Legend has it that when U2 were finished making The Joshua Tree, they went to Kirsty MacColl, and asked her how the album should be sequenced. MacColl put the tracks in the order she liked them best, from her favourite to the worst (we don’t know where, or if, she drew the line between the good and the bad ones). “With Or Without You” came in third.

I like this story, not just for MacColl’s winning pragmatism but because she got it largely right. The Joshua Tree became U2’s breakthrough from stardom to megastardom partly because it opens with a trio of shimmering desert mirages which are somehow also stadium rock bangers, as fine a statement of “This is what we’re doing now” as any band has managed.

One of the crucial things about them – it’s why “Take Me To The Clouds Above” works – is that those songs aren’t exactly working as songs. If anything, the Joshua Tree singles are settings – the Edge and Lanois are taking chords and building spires of yearning out of them, and the fact that the prayers being offered from those spires are those of Bono Vox are somewhat coincidental.

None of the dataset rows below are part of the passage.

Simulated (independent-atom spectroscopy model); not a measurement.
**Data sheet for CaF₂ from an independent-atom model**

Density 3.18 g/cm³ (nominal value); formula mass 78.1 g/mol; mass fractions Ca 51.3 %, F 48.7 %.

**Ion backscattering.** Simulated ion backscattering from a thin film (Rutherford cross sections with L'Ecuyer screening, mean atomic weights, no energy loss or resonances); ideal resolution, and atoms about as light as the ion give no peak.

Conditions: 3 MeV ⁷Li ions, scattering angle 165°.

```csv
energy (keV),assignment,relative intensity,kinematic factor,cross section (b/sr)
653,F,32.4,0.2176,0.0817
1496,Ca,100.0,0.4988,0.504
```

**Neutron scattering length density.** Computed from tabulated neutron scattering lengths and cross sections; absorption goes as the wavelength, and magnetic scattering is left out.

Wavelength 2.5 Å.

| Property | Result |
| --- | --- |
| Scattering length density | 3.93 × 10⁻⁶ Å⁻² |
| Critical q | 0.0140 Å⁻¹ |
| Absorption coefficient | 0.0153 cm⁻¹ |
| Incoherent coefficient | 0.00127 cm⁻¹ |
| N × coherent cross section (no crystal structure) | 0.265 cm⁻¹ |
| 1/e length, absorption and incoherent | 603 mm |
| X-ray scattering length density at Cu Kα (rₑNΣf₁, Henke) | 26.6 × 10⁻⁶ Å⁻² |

Each of those three songs led to a hit cover – a good sign that U2 was onto something. (Sadly the trail ends there – nobody has yet risen to the challenge of putting a donk on “Bullet The Blue Sky”) The Chimes’ “I Still Haven’t Found What I’m Looking For” was first, which won Bono’s approval, probably because it took him seriously as a gospel songwriter. But it loses the actual wilderness spirituality in U2’s original, which for me is all in the hazy landscape and not in the prophet bellowing his way through it.

Next the Pet Shop Boys took on “Where The Streets Have No Name”, combining it with hi-NRG classic “I Can’t Take My Eyes Off You” in a gentle early test of the 90s’ U2’s commitment to postmodern spectacle. The Pet Shop Boys’ record is one of their best, keeping the surging, revelationist underpinnings of U2’s song and marrying them to more profane desires: the spliced tracks complete each other in tender and delightful ways.

And here, thirteen years later, is another mash-up, ticking off the third Joshua Tree hit, “With Or Without You”, by reducing it to its purest form: those plangent, drifting notes the Edge spins the song around. It’s Bono’s best performance of the three in its original, but no matter: producers LMC junk him entirely, words and tune, putting in a resung verse hook from Whitney Houston’s “How Will I Know?”. A hook that in any case catches some of the same trembling uncertainty in the face of love’s enormity.

Or it does when Whitney sings it. Rachel McFarlane’s pedigree providing vocals for the likes of N-Trance points to how she approaches “Take Me To The Stars Above”, turning it into a no-nonsense clubland belter. This absolutely boosts its commercial potential and I doubt we’d be discussing it if it wasn’t for what she does – but it blunts some of the emotional edges on this particular combination, replacing romantic faith and doubt with a forthright conviction. (Maybe it’s just that matching Whitney for nuance is a really hard job for anyone.)

What we’re left with is a mash-up which makes exactly the right decisions as to which parts of its songs to snatch but which then uses them in a way that’s a bit too brusquely workmanlike to completely satisfy. This is something we’ll see a lot in club music number ones for the rest of the 00s (and beyond) – records which are as good as they need to be and no better. Or as Adam Clayton put it in a review shorter than mine but just as accurate, “It’s got a good beat, you can dance to it.”